Factors like practice area, firm size, experience, and geographical location impact the salary ranges of lawyers and paralegals. But on the whole, lawyers garner significantly higher incomes than paralegals. Bearing these factors in mind, we can use national averages as a general comparison.
The U.S. Bureau of Labor Statistics (BLS) cites the median 2020 pay for paralegals and legal assistants as $52,920 per year. Note that the BLS combines paralegals and legal assistants here, though there is variance between the roles. By comparison, the BLS median 2020 salary for lawyers was $126,930 per year—more than double the median salary of paralegals and legal assistants.
What are the job prospects for a paralegal vs. a lawyer?
Wondering what the difference between a paralegal and a lawyer is in terms of job prospects? Pursuing a career in the legal industry—whether as a paralegal or an attorney—is a sound bet, with the BLS showing growth in the job outlooks of both types of roles.
However, with a projected growth rate of 12% between 2020 and 2030 (which is faster than average), the employment outlook for paralegals and legal assistants looks to be slightly better than that for lawyers, which is projected at 9% (or as fast as average) for the same 10-year future period.
According to the BLS, the heightened job prospects for paralegals stems from law firms looking to become more streamlined and efficient. Paralegals can assist lawyers with legal tasks at a lower cost while also driving efficiencies and innovation at law firms. It makes sense that paralegals will become increasingly in demand in the coming years.
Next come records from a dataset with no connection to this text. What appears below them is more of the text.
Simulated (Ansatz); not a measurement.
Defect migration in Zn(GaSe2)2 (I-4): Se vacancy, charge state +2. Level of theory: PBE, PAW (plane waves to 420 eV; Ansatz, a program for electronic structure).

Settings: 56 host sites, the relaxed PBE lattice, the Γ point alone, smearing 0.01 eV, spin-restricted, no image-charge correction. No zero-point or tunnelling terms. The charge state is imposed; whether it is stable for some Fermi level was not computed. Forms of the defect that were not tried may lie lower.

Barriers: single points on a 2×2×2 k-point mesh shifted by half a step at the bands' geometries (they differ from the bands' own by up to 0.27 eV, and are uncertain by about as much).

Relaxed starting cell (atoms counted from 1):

What’s the difference between education and training required for a paralegal vs. a lawyer?
There is a significant difference when it comes to education and training requirements for paralegals and lawyers.
Paralegals: Experience, education, and certification
According to the ABA, paralegals can be qualified by education, training, or work experience (or, more commonly, a combination of the three). This means that technically, there are no national formal education requirements for paralegals. However, some states do require paralegals to be certified and complete continuing legal education (CLE) training hours. So, be sure to check your state’s requirements if you’re considering a career as a paralegal.
In practice, most paralegals have some combination of formal education and paralegal-specific training and certification. This education includes an Associate’s or Bachelor’s degree in paralegal studies, criminal justice, or a similar field.
While certification is not currently a requirement for paralegals, it is a common way for paralegals to improve their career prospects. In terms of certification, there are many paralegal certification options available. However, the quality and reputation of these certifications can vary. If you’re looking to be certified as a paralegal, the NALA (National Association of Legal Assistants (NALA) and the National Federation of Paralegal Associations (NFPA) offer reputable certification programs—as well as resources on paralegal education and training.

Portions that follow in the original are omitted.